The petitions before the Supreme Court are asking for the judges to cure the defects in the judgment as laid down by the same court in 2013. These defects, the petitions argue would lead to such a gross miscarriage of justice, that the court must exercise its powers and correct its previous decisions.

The curative power of the court is a recent judicial innovation, and this case in some ways is a test of how this power is exercised. Will the Supreme Court use this power to rectify its mistake in 2013 completely ignoring reams of evidence placed before it, evidence that showed the ways in which the law impacts the LGBT community? Or will it uphold its earlier view that ‘that there was insufficient evidence of discrimination against what it termed “a miniscule minority”’?

The struggle for LGBT rights in India is a relatively recent political battle that has galvanized support from a wide spectrum of people across ideological boundaries, and cutting across barriers of age, language and class.

The colourful pride marches; flamboyant imagery, the determination and enthusiasm with which this battle has been waged have won the minds and hearts of many in this country. Whichever way the court goes, the gains made by the LGBT movement cannot be reversed that easily. Thousands of people continue to come out every day, and law or no law, there is no way that LGBT persons can be forced back into the closet.

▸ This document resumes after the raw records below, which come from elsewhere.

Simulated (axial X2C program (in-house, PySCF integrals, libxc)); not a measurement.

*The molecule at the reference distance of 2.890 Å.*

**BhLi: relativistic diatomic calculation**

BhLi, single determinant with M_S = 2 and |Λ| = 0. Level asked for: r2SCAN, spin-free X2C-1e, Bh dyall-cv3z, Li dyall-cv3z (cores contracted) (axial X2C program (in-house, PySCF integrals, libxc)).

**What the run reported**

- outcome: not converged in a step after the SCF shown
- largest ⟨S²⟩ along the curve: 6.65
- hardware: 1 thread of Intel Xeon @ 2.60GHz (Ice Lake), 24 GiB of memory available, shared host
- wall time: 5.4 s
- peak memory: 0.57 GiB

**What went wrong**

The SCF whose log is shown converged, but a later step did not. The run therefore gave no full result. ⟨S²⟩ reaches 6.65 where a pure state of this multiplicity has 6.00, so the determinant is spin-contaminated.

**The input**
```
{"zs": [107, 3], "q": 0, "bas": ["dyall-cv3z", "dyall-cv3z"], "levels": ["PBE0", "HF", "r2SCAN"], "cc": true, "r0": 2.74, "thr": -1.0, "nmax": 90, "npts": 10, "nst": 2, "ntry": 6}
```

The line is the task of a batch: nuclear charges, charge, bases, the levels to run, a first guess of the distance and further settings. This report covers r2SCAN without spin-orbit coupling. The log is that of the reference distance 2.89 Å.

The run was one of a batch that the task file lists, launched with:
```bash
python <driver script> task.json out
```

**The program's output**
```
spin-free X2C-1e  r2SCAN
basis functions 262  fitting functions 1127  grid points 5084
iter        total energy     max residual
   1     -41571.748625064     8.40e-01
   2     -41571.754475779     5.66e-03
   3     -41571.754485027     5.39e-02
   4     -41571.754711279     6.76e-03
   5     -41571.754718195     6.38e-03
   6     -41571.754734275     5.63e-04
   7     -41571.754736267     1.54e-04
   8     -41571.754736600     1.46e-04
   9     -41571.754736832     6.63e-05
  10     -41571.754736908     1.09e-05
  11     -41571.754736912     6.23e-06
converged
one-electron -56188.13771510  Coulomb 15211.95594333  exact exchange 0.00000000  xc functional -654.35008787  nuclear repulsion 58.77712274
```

The stage is set. The long emotive legal battle has lasted for over a decade. It will be ironic if the political struggle for LGBT rights is not matched by appropriate legal changes. The Supreme Court’s decision in 2013 stands out like a sore thumb among its own judgments, including the Court’s 2014 NALSA verdict on the rights of transgender persons. It remains to be seen if this bench of the Supreme Court will display courage to right a wrong that has and is being committed, through an inhuman application of the law, against sections of our own people.